The Dow plunged triple digits on Tuesday as investors worried about a slowing economy, the strong dollar and an imminent interest rate raise by the Fed. Basically, to Jim Cramer, it felt like everything went wrong.
"What's good for the stock goose isn't necessarily good for the stock gander. Not everything can be bad all at once!" the "Mad Money" host said.
Cramer added that this especially applies to stocks like Whole Foods, which is just too low to sell right now. However, that doesn't mean the stock is bad news. So with that said, Cramer tore apart the remaining market rubble to see where the hidden bargains can be found.
The first element that weighed down the averages on Tuesday was the fast growing strength of the dollar. And while many view this trend as being negative for all companies, Cramer does not agree.
"I personally believe that the euro has bottomed and the dollar has peaked," he added. (Tweet This)

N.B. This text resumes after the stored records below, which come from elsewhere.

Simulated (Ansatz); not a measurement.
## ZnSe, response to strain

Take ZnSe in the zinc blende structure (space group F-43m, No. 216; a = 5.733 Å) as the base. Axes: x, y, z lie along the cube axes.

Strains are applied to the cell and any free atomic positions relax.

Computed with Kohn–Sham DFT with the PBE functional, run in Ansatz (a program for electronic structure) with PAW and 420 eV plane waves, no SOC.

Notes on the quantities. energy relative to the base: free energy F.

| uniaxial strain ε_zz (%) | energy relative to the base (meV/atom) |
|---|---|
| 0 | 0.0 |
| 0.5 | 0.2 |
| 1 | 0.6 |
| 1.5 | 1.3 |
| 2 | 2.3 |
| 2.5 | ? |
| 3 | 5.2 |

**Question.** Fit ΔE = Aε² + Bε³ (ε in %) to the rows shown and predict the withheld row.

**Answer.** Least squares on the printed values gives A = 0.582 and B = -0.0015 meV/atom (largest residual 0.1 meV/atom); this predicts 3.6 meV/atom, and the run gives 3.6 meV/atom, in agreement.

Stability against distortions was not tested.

Another trend that stuck out to Cramer was the oil patch. It was under immense pressure on Tuesday, and Cramer suspects that this was the group that set a dark cloud over the entire market. Oil stocks have become strong winners lately, but the strong dollar and news that Iraq will increase oil production put a dent in the price of crude.
But again, just because oil was clubbed doesn't mean the entire market should be. There are plenty of stocks that rally from lower oil and gas prices, such as the restaurant, retail and airliners.
And while there were plenty of negative rumors in the market that could be true, Cramer wanted investors to realize that even if these are legitimate worries—there are still stocks that are worth buying.